Sekhethela v William Fourways and Others (2023/085953) [2023] ZAGPJHC 1058 (21 September 2023)



IN THE HIGH COURT OF SOUTH AFRICA

GAUTENG DIVISION, JOHANNESBURG

Shape1


(1) REPORTABLE: NO

(2) OF INTEREST TO OTHER JUDGES: NO

(3) REVISED: NO

(4)

SIGNATURE DATE 21/09/2023




Case number: 2023/085953







In the matter between:


MAILE SEKHETHELA Applicant


and


THE WILLIAM, FOURWAYS First Respondent


KEN AINSWORTH Second Respondent


RAWSON PROPERTIES DAINFERN Third Respondent



JUDGMENT



PULLINGER, AJ


INTRODUCTION


[1] There are certain sayings that may fairly be described as proverbs pertinent to litigation that have developed over time and are apposite to this application. One is that where one litigates in haste, one repents at leisure. This proverb underlines the importance of properly considering one’s case before the launching of an application, especially an urgent one, to ensure that a proper case for relief is made out. Another is to avoid drafting with the proverbial "hot pen". This leads ineluctably to emotive and sometimes incorrect statements being made in the papers. No regard was had to these proverbs in the present case.
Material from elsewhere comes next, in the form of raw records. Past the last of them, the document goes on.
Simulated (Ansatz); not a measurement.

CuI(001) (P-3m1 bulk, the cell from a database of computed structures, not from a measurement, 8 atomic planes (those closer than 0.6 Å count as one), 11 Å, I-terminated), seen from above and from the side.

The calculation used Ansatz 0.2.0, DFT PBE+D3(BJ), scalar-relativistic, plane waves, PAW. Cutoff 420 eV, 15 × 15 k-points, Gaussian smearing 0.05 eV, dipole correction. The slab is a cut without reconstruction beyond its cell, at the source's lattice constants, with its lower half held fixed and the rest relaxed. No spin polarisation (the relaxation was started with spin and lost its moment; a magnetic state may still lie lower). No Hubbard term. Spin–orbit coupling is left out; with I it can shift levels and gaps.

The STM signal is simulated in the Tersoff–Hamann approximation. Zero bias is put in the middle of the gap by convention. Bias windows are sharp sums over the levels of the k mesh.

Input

[2] The applicant approached this Court by way of an urgent application, on extremely abridged time periods, claiming relief, couched as follows:


"1. To the extent necessary, authorising the Applicant to dispense with the ordinary rules relating to forms, service and time periods prescribed in the Uniform Rules of Court and that this application be heard as an urgent application in terms of Rule 6(12);


1.[sic] That all the respondents be ordered, without delay, after service of this order electronically, to restore biometric and/or app [sic] access to unit 127 occupants; The William, Fourways.


2. That the respondents be prohibited and restrained from taking any steps, whether it be directly or indirectly, to prohibit the applicant from granting to visitors, family, friends, delivery services,' [sic] access to the premises mentioned at paragraphs [sic] 2 of the notice of motion.


3. That the first and second respondents pay the costs of this application jointly and severally on the attorney and client scale.


4. That the applicant be granted leave to approach this court on an urgent basis, should the respondents fail to adhere to the terms of this order…"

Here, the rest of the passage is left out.